Imaging the Black Hole at the Center of Our Galaxy
On April 5, 2017, a team of astronomers, engineers, and technicians attempted something unprecedented; they linked together a worldwide network of radio telescopes — including the Atacama Large Millimeter/submillimeter Array (ALMA), with the goal of imaging the outer edges of a supermassive black hole.
Black holes are reality-bending concentrations of matter in space. They can be forged when a star at least five times the mass of our Sun dies a spectacular death in a supernova explosion. The collapsing core from this explosion becomes so dense its gravity prevents even the fleeting particles of light from escaping its grasp.
Other black holes, millions to billions of times more massive than our Sun, reside at the centers of galaxies. These supermassive black holes exert tremendous influence on their home galaxies, especially when they gorge on gas and stars.
Though astronomers have long studied the impact of black holes on the universe, no one has ever imaged the actual point of no return, where matter and energy cannot escape a black hole — the so-called event horizon.
By combining the collecting area of ALMA and other millimeter-wavelength telescopes scattered across the globe, the EHT may finally achieve that goal.

What Is the Event Horizon Telescope?
The Event Horizon Telescope (EHT) is a worldwide network of radio astronomy facilities linked together with the goal of studying one of the most exciting objects in the known universe — the edge of a black hole.
The EHT derives its extreme magnifying power by connecting widely spaced radio dishes across the globe into an Earth-size virtual telescope. This technique, called Very Long Baseline Interferometry (VLBI), is the same process that enables telescopes like the Very Long Baseline Array (VLBA) and the Atacama Large Millimeter/submillimeter Array (ALMA) to achieve such amazing power and resolution. The difference between existing VLBI facilities and the EHT is the sheer geographical scope of the EHT project, its extension to the shortest observing wavelengths, and addition of the unprecedented collecting area enabled by ALMA.
The EHT will observe the center of our galaxy at a wavelength of 1.3 millimeters. This particular wavelength is essential to peer into the otherwise obscuring veil of dust and gas near the center of our galaxy. The telescope will achieve an astounding resolution of 10 – 20 microarcseconds — which is the equivalent of reading the date on a coin in Los Angeles from the distance of New York City.

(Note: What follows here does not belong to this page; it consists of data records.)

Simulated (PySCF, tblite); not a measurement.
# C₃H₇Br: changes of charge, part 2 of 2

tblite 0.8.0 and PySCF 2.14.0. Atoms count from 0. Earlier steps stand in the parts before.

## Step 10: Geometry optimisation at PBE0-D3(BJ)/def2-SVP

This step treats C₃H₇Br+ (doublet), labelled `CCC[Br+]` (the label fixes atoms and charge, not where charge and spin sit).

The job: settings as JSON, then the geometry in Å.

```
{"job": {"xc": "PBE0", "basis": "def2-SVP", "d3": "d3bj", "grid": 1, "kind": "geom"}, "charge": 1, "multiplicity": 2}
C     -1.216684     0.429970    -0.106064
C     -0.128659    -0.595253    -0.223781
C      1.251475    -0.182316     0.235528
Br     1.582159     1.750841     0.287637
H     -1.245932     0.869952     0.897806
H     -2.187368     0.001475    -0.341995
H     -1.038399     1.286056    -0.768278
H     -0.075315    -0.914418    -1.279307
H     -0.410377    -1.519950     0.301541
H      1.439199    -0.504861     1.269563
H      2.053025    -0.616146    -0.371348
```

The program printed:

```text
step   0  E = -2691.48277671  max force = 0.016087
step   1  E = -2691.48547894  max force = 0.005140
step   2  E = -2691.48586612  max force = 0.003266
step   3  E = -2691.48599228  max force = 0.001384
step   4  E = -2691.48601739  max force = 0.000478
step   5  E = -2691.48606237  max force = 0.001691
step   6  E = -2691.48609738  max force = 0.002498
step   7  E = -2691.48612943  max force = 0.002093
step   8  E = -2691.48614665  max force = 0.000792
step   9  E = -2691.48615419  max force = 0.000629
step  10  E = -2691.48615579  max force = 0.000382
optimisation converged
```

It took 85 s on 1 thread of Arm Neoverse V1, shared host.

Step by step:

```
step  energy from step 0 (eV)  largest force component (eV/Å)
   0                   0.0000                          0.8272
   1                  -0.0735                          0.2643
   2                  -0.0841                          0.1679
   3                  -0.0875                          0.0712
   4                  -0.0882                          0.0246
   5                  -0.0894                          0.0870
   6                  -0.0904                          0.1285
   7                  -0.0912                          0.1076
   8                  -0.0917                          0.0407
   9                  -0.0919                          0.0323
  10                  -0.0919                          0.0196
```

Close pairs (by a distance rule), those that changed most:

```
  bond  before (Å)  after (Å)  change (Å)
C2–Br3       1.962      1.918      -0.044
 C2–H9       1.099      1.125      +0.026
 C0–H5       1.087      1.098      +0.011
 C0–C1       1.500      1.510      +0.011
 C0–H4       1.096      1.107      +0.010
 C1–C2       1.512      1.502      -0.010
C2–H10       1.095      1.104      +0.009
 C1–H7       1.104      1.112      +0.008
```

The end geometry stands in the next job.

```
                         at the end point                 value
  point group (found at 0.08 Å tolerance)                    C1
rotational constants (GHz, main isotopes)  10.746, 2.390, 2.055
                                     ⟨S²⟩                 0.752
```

Black Holes and the Event Horizon
Supermassive black holes lurk at the center of all galaxies and contain millions or even billions of times the mass of our Sun. These space-bending behemoths are so massive that nothing, not even light, can escape their gravitational influence. Understanding how a black hole devours matter, powers jets of particles and energy, and distorts space and time are leading challenges in astronomy and physics.
The black hole at the center of the Milky Way is a 4 million solar mass giant located approximately 26,000 light-years from Earth in the direction of the constellation Sagittarius. It is shrouded from optical telescopes by dense clouds of dust and gas, which is why observatories like ALMA, which operate at the longer millimeter and submillimeter wavelengths, are essential to study its properties.
Supermassive black holes can be relatively tranquil or they can flare up and drive incredibly powerful jets of subatomic particles deep into intergalactic space; quasars seen in the very early Universe are an extreme example. The fuel for these jets comes from in-falling material, which becomes superheated as it spirals inward. Astronomers hope to capture our Galaxy’s central black hole in the process of actively feeding to better understand how black holes affect the evolution of our Universe and how they shape the development of stars and galaxies.
High resolution imaging of the event horizon also could improve our understanding of how the highly ordered Universe as described by Einstein meshes with the messy and chaotic cosmos of quantum mechanics – two systems for describing the physical world that are woefully incompatible on the smallest of scales.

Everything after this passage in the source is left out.